Trust executive director Lindy Nelson said it had worked with more than 1800 women in NZ primary industries in six years, developing their skills and confidence from grassroots to governance of large companies.

Girl on Fire was based on the three Cs – confidence, connected and contributing as wives, partners and mums in the community, in their industry and to food production.

“Once they are connected and understand their value women start connecting with people to contribute to their farms, communities and industry in a way that is meaningful to them,” Nelson said.

As she addressed the seminar she likened confidence to baking a cake.

“It’s step by step.”

Connected was about getting along and finding meaning.

“We are social animals, like a herd of cows or a flock sheep we follow.”

Finding purpose in life was not about the vague, fluffy stuff in the cloud.

“It’s about getting really connected with your ultimate goal.

“Women have huge capability in agriculture in NZ and agriculture needs you – you need to realise full potential,” Nelson said.

Fitting into a farming family was not always easy. It often meant recognising their own identities.

“Knowing where you fit and where you can add value is key to contributing.”

Contributing was about finding that leadership voice and that started by getting involved, learning new skills, banking those skills and realising you are growing from every new skill.

“Braveness comes from a cause that you are connected to and finding that leadership voice is often understanding that something is greater than your own nervousness.

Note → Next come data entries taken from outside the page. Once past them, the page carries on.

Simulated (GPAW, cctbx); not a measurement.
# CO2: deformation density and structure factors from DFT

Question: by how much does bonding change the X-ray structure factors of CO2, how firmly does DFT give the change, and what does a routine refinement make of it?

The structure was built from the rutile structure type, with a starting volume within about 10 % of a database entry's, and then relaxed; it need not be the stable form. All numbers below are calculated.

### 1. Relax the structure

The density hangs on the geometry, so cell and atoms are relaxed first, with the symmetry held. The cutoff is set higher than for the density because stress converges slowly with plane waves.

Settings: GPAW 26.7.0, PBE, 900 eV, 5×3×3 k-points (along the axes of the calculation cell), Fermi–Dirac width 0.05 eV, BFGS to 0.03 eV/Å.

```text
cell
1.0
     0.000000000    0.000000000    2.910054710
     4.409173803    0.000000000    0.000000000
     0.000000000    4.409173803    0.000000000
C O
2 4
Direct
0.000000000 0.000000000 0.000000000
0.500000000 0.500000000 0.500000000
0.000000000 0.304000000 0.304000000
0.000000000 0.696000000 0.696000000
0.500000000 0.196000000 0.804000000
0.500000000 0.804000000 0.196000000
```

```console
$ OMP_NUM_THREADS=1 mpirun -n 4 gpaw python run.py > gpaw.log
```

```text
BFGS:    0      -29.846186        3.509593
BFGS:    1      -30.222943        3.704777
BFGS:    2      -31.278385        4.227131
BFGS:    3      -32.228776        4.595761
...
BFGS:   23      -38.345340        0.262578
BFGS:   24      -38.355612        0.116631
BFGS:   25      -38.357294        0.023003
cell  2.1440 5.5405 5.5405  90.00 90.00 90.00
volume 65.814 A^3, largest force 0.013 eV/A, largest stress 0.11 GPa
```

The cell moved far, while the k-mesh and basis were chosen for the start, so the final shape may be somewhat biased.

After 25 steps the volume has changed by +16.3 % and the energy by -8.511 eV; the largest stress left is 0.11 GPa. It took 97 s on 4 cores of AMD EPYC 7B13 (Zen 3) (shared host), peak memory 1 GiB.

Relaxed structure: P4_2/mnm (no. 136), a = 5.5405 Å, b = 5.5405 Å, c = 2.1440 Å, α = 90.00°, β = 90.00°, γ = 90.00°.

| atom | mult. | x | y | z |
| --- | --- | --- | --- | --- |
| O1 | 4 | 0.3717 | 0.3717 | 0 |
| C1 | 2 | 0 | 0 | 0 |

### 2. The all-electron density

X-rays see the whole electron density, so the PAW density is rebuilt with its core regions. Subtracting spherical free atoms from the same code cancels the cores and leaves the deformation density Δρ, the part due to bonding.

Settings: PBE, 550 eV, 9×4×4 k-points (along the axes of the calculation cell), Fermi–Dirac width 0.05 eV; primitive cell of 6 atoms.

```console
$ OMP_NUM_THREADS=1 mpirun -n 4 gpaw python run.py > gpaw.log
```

“When you get connected and contribute you will find the strength will come from challenge and diversity.

“In a rural woman’s life you don’t need positional power to have influence or be successful – success comes from personal power and passion,” Nelson said.

“So think big and live that philosophy. Live your values and be generous with your time, skills and expertise and integrate that with time for family, who are also living their lives.”

Farming Mums NZ founder and administrator Chanelle O’Sullivan said the online community for rural women was about supporting, inspiring and connecting.

“If you love laughs, humour and creating new friendships and connections then come join us at Farming Mums NZ,” O’Sullivan said.

“Pretty much we are mumtrepreneurs working with, talking with and sharing with one another to build confidence and integrity in our lives.”

O’Sullivan urged women to map a life strategy.

“Your goals, desires, ideals and make a plan – do what you love, do what you are good at, have courage to be confident and find other women to help you on your journey.

“It’s a journey worth living if you find the worth and we are stronger together,” she said.

Farming Mums was set up as an online support group for farming women because of a need for friendship and understanding that could survive the barriers of rural isolation.

Since its inception in 2013 it had grown to near 9000 members and continued to grow by 50-80 members a week with a very active membership.

“It’s not unusual to have 150 individual posts and 600+ likes on one post in a 24-hour period,” O’Sullivan said.

The group covered rural women from all age groups, from the top of the North Island to the bottom of the South.